Brain dump tracking idea
Can Cursor keep track of my projects?
The content ideas in this file were dumped here without a better place to go.
It’d be nice if there was a text-based todo for content strategy that cursor could work with, similar to how the Photos project came together. Maybe in the new /docs folder?
Long post brain dump
Apps vs Content
I.e. the web is awesome
(pasted from a message to #dev on indieweb slack on 11/8)
(sparked by sharing my “apps vs content” mental framing to understand the big commercial mainstream web vs the indieweb with a bit more neutral and empathetic mindset, rather than the antagonistic one)
“The web” isn’t just one thing (and it’s not dying either, IMO)
If the web was dying, then by definition the indieweb couldn’t be thriving, right? But it’s super alive and been a huge source of re-finding my love of the game again in the last two years.

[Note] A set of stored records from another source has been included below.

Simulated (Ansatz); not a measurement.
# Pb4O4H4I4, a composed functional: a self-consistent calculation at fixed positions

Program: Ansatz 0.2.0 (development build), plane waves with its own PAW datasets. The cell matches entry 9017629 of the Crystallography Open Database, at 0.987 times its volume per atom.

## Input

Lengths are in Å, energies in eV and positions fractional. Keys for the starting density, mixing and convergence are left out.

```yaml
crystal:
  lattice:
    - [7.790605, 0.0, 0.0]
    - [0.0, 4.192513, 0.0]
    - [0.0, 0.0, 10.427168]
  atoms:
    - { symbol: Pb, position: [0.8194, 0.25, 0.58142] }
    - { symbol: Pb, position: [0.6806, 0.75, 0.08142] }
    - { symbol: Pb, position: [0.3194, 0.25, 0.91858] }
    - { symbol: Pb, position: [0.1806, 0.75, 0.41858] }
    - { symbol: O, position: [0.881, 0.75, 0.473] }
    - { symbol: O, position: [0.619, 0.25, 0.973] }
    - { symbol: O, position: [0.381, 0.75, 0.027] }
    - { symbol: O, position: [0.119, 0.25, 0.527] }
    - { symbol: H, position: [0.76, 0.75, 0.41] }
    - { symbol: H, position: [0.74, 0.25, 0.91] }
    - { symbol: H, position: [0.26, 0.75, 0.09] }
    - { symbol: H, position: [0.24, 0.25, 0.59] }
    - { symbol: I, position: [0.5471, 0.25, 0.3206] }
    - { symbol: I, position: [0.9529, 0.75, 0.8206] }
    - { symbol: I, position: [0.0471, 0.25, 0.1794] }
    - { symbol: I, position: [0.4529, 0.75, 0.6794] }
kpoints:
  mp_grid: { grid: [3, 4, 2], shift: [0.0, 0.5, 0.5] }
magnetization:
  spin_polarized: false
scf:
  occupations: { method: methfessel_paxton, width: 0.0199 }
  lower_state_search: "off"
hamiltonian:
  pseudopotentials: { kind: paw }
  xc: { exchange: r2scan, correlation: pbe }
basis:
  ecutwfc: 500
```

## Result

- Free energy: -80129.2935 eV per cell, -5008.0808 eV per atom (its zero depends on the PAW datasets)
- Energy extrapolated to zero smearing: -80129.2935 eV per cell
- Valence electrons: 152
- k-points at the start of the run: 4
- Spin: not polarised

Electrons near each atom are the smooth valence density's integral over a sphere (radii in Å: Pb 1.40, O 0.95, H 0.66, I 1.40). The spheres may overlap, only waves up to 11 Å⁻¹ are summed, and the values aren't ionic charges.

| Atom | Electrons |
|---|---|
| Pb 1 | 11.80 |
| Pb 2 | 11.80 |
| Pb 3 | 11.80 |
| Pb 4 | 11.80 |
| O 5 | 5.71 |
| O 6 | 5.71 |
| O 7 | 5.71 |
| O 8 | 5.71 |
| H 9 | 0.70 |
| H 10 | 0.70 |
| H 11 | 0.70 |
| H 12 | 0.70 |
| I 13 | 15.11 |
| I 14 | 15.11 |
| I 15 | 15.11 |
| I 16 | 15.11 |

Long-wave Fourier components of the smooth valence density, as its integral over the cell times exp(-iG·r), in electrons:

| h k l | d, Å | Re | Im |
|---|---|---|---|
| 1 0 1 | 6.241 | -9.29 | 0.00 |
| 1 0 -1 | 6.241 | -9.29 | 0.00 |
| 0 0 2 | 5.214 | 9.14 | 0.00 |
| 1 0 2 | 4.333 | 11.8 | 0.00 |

James: Not only that, the “web is dying” discourse does not acknowledge that there are new people who are deliberately opting to make personal websites as a means of expression online.
Yes! The creative new spark that feeds the virtuous circle.
So true that we need more optimism.
Honestly, I think I’ve got a solid 5-10k word long form essay in me about how the web is thriving.
Something about how the indieweb doesn’t need big tech to die (or even be evil) in order to be good on its own.
Flesh out with:
Also, for this particular idea, maybe link to the webappreciation variations in the /drafts folder, it might be the same “web is cool, not dead” thesis.
Also also, consider parodying the Wired cover and make a cool giant orange graphic about the “web is alive” with the “dead” struck out and replaced with the alive text, or to style a “not” before the dead as a superscript with the ^ up carrot.